Again, the rowers of Warwick

Rebecca Wheeler alerted me to the appearance of this year’s Warwick Rowers‘ calendar, with this image, among others:

Playful decadence, with grapes

(Using a standard genital symbol as a cock-tease screen is a nice touch, though it’s been done before.)

Previously on this blog:

on 11/11/14, “Calendar boys”: Warwick Rowers in #2 and #3

on 10/24/16,  “Naked boys playing at liberty”: naked guys’ horseplay; #2 Warwick Rowers

They’re remarkably fit — well, they’re rowers — and playful. And earnest, as described in this HuffPo piece from the 25th, “The Warwick Rowers’ Steamy 2018 Calendar Has An Incredible Aim: The brawny, buff boys are back and ready to bust stereotypes” by Curtis M. Wong:

The Warwick Rowers are baring (almost) all once again for a steamy calendar they hope will further the “worldwide social movement” they launched nearly a decade ago.

The 2018 edition sees the Rowers, who are students at the University of Warwick in England, posing au naturel on the grounds of regal-looking estates in Spain and the U.K. The guys began stripping nude for the project in 2009 to raise funds for rowing gear, and though their earliest efforts were considerably less cheeky, their calendar quickly found an audience among gay men…

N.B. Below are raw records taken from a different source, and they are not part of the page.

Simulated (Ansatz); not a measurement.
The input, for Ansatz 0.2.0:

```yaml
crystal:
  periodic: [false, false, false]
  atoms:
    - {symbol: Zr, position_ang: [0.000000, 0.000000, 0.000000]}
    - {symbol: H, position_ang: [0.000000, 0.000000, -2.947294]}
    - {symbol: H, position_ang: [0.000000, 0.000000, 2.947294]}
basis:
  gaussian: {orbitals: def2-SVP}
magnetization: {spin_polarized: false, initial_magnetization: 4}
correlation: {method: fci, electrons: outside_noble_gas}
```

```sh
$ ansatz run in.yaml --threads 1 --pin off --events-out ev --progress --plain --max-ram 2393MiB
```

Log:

Once the Rowers caught on to who their most fervent admirers were, they opted to re-conceive their mission. Since 2012, proceeds from calendar sales have been donated to Sport Allies, a U.K. advocacy organization aimed at combating homophobia and gender bias in team sports. Recent editions of the calendar have raised more than $300,000 and are sold in 77 countries.

As in previous years, the 2018 calendar features many of the men sunbathing together and lounging around in various stages of undress. In a 2015 interview, rower Tristan Edwards explained that the photos are meant to be more playful than explicit, in hopes of normalizing male-on-male intimacy among both athletes and sports fans.

“A lot of the problems around homophobia in sport come from the enforcement of gender norms… people saying what a man is or what a woman is,” Edwards told HuffPost. “We don’t want to be put into a box in terms of what a man ‘should be’ in sport. This is how we think you can act.”

Always nice to see the University of Warwick Boat Club in action.